Therefore, the product of said labor (as well as the work itself and the way in which it was organized) was sui generis, given that it manifested what was at the time a non-conformist, surrealist stance with regards to the values on which the Western world was founded as a whole.

These structures are an emotional, moving kind of architecture; and, at the same time, they are architecture-sculptures. They are constructed caprice, as we Spanish-speakers say --"folly", according to the English. They represent the surrealist movement as a unique architectural masterpiece of the human creative genius, making them unparalleled.

Cultural criteria (iii):

For years, Edward James encouraged collaboration from his workers. He came from the kind of experience where he had sponsored and provided incentive for creators like Nicholson, Casson, and Dalí. However, at Las Pozas, his interlocutors and the recipients of his generosity were local masons, carpenters, and blacksmiths.  He dialogued with them, he proposed ideas, and he paid them for their work. The masons themselves, upon executing said work, enriched it with their personal interpretations and contributions.
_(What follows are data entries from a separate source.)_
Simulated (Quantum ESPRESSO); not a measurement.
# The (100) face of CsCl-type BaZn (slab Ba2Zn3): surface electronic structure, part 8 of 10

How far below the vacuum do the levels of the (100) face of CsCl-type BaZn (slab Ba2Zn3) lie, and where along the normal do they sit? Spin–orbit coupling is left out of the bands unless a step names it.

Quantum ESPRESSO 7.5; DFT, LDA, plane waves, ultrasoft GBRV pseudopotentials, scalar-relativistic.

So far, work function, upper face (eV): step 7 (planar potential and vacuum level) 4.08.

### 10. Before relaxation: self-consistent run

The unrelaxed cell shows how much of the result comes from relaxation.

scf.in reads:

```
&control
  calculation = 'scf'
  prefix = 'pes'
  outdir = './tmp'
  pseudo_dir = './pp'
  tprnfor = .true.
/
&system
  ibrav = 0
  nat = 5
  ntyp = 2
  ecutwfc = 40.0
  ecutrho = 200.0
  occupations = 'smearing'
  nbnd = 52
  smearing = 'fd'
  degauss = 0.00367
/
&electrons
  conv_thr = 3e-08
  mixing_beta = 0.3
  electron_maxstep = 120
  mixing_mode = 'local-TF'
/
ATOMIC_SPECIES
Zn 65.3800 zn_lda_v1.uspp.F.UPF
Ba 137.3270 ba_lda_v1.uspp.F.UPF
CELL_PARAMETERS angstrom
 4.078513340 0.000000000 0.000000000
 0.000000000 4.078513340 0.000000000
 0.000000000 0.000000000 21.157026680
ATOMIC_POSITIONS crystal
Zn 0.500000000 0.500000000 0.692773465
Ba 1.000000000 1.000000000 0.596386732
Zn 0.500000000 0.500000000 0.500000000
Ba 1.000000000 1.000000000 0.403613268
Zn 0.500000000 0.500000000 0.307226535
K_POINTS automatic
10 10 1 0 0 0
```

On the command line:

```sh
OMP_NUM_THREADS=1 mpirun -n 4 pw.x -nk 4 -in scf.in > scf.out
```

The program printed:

This dialogue with workers who were accustomed to looking at their surroundings and their labors from a traditional, local, folkloric, and agrarian perspective was fomented by Edward James in his capacity as an intellectual, and as a knowledgeable patron who was already the owner of a vast collection of surrealist art.

It can be stated that surrealism as an art form, unlike previous avant-garde movements, upheld free association and correlations between opposing references. But in addition to psychoanalysis or Marxism, it also aspired to change the world, and its tenets have survived until the present day. Mexico welcomed Breton when he traveled here expressly to meet with Leon Trotsky. They drafted, together with Diego Rivera, a manifest: For an independent revolutionary art. In later years, those who espoused the surrealist aesthetic, including poets of the stature of Octavio Paz, would write some of their most important works. Indeed, "Obsidian butterfly" appeared in the Surrealist Almanac and was later published in a fundamental book: Eagle or Sun?1 A surrealist substratum has permeated Mexican culture since then, and has been kept alive through English and Mexican artists such as Leonora Carrington2 who, not coincidentally, were close to James, overflowing from there into other creators.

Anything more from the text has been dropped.